The cross-sectional area of the collector material is determined as appropriate according to the battery capacity and other factors of the nonaqueous electrolyte secondary battery. Normally the cross-sectional area of the collector material will be determined at a value such that no great electricity loss will occur due to the collector material. From this point of view, it is considered preferable that the cross-sectional area of the collector material be amply large. However, if the cross-sectional area of the collector material is made too large, the collector material will become large-size and moreover will become heavy. As a result, the nonaqueous electrolyte secondary battery will become large-size and also heavy. Hence, the collector material is determined at as thin and small-size as possible within the range in which no great electricity loss will occur due to the collector material.

In cases where the battery capacity is 5 to 50 Ah, as for example in the nonaqueous electrolyte secondary battery 1 of this embodiment, generally a cross-sectional area of the collector material is on the order of 1.5 to 10 mm².

As stated above, the nonaqueous electrolyte in the nonaqueous electrolyte secondary battery 1 contains LiBOB. Thanks to this, improved cycling life can be realized. However, the inventors have discovered, as a result of diligent researches, that in nonaqueous electrolyte secondary batteries with a nonaqueous electrolyte containing LiBOB, the battery interior will be prone to heat up in the event of trouble such as the battery being crushed due to impact from the exterior. The cause of this is surmised to be that during a trouble such as the aforementioned, the electrode assembly 20 is heated, and when it exceeds a certain temperature, reaction products derived from the LiBOB give rise to new exothermic reactions. Now, with the nonaqueous electrolyte secondary battery 1, the cross-sectional area of the collector material 17 (precisely, the cross-sectional area of the thinnest portion of the connecting portion of the collector material 17, which connects the portion connected to the positive and negative electrode substrate 21a or 22a and the portion connected to the terminal 13 or 14, respectively) is not less than 1.5 mm². Thanks to this, the heat of the electrode assembly 20 is readily dissipated via the collector material 17 and the container 10. Thus, during a trouble such as the aforementioned, temperature rise of the electrode assembly 20 will be prevented in the nonaqueous electrolyte secondary battery 1, and so the exothermic reactions that would result from such temperature rise can be avoided.

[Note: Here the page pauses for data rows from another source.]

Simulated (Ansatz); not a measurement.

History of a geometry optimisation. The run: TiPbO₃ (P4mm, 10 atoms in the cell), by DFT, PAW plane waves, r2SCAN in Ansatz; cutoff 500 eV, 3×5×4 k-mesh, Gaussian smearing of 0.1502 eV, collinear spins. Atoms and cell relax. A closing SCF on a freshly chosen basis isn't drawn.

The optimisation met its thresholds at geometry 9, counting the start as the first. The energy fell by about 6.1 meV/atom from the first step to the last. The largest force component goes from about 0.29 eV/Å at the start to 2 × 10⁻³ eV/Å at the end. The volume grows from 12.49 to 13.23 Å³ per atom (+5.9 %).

In the interest of further preventing the nonaqueous electrolyte secondary battery 1 from heating up, the cross-sectional area of the collector material 17 will preferably be not less than 1.5 mm², and further preferably will be not less than 3.0 mm². However, if the cross-sectional area of the collector material 17 is too large, the nonaqueous electrolyte secondary battery 1 may be too large in size or the weight of the nonaqueous electrolyte secondary battery 1 may increase too much. Hence, the cross-sectional area of the collector material 17 will preferably be not more than 10 mm², and further preferably will be not more than 7 mm². Similarly, the thickness of the collector material 17 will preferably be not less than 0.5 mm, and further preferably will be not less than 0.6 mm. The thickness of the collector material 17 will preferably be not more than 1.5 mm, and further preferably will be not more than 1.0 mm.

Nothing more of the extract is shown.